Some poetry lovers might say Joe Heithaus’s work is out of this world. Heavenly. Otherworldly.
Come this summer, they’ll be literally correct. “Silence,” a sonnet written by the DePauw English professor is headed to the moon, part of a poetic payload arranged by Samuel Peralta, a physicist, entrepreneur and art aficionado who already has deposited some of his own written words there.
The poem will be etched on nickel microfiche, which should last millions of years, Peralta told Heithaus.
“Crazy? It does really feel humbling and exciting,” Heithaus said.
Peralta became aware of Heithaus and his poetry in a roundabout way. Heithaus has been friends with Joyce Brinkman, Indiana poet laureate from 2002-08, since their poems and those of three other “airpoets” were placed onto stained-glass windows in the new Indianapolis International Airport.
At least four years ago, as Brinkman recalled, she was surfing the web for stories about the heavens. “I’ve always loved the moon,” she said. “I’m just so attached to the moon and the stars and looking at the sky.”
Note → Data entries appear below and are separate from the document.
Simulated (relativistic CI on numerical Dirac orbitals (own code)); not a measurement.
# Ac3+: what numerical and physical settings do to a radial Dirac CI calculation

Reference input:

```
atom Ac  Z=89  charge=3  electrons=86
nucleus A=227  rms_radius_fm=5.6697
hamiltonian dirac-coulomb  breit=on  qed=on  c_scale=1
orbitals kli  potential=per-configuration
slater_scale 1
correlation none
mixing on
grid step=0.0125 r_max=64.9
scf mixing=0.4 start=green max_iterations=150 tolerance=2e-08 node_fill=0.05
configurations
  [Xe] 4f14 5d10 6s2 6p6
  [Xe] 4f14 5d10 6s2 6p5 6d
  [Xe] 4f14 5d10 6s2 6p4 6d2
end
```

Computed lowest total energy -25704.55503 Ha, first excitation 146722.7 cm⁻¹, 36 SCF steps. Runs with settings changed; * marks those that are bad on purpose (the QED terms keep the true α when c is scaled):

She happened upon a story about Peralta’s “Lunar Codex” project to send art – digitized paintings, music, novels and more – to the moon and she immediately emailed him, telling him she’d like to compile a poetry anthology for inclusion in his payload.
Silence. Until last month, when Peralta – apologetic for the delay – emailed Brinkman and took her up on the offer to create “The Polaris Anthology.” Having already sent one payload to the moon, Peralta had arranged to send two more, and he was willing to include the poetry anthology in the third, tentatively scheduled for launch in summer 2023.
“I want this to be as diverse as possible,” said Brinkman, whose goal is to have a poem from every country in the world. “Diverse in geography, diverse in culture, diverse in language … diverse in forms.”
She realized the job was monumental, so she decided to split it into three volumes and recruited Heithaus and a Butler University professor to edit the other two. Heithaus is responsible for finding poets from Africa and Europe whose work is inspired by rock, water or air. Brinkman is handling North and Central America and Asia, and looking for poets who write about stars, the sun and the moon. The Butler prof is looking for poets from South America, Australia and Antarctica to write about ice, wind or fire.
“I’m happy to have (poems) that deal with the science of all this, but you might write a poem about your love life and it might come off of the word ‘fire,’” she said. “The words are a jumping-off point. They’re an inspiration point.”
The hitch is that the editors are looking for submissions to be made by Feb. 15. After that, “we’ll be doing targeted calls for the places that we’ve missed, maybe some forms that we think we ought to have in there.”
Heithaus said he has connections with several poets in Africa, including some he met on a winter-term trip to Ghana in 2007, and already has received about 20 poems. He asked Emilie Prince ’23 to vet the submissions not only because was she in his poetry class last term, but because she recently played the lead character, who was obsessed with stars, in the play “Silent Sky.”
“Being involved with a project that will result in poems on the moon is, frankly, jaw-dropping,” said Prince, who plans to submit her own poems for consideration. “… I am a student of poetry, and a student of space. My father, Joseph Allen (’59), an astronaut, traveled to space twice (on shuttles Columbia and Discovery). He inspired my love for space. Meanwhile, my mother, Laura Prince – photographer and art teacher – inspired my love for the arts. I always tell my incredibly STEM-oriented astronaut father it is poetic justice that he should have a poet for a daughter.”
If all goes as planned, the anthology – etched on nickel microfiche – will be deposited into a “moon box” and attached to the Peregrine lunar lander, which was built by Astrobotic Technologies Inc., and launched – alongside a NASA rover – on a rocket built by SpaceX.
As if this all weren’t already the stuff of science fiction, Peralta reached out to Heithaus this week and asked him to submit three poems so one could be included in his second payload, scheduled for launch this summer aboard the Nova-C lunar lander built by Intuitive Machines. He had a little room left in a payload that already includes a poem on which Brinkman collaborated.
Peralta selected “Silence,” which originally appeared in Heithaus’s 2012 book “Poison Sonnets.” Heithaus said he agreed that it was the most appropriate of the three, “in terms of it being on the moon in that profound silent space.”
At 14 lines, the poem takes the form of a sonnet, “but it is in what I might call ‘broken couplets,’” Heithaus said. “Each line rhymes, but the form breaks the couplets.”
Silence
No such thing really. No pitch black either.
Right now, some ringing in my ear, some air
moving through a duct and outside
birds, cicadas, while dry leaves slide
across pavement. And even in the dark there’s light.
As a boy, alone in a room, scared of the night
I’d stare at that line beneath the door
knowing in the hall my mother’s
footsteps and my father’s voice were near.
But now I sometimes want to live there
in some silence, some deep black
space of my own invention where I go back
to some conjured beginning before I uncurled
from my mother’s womb, before words, before the world.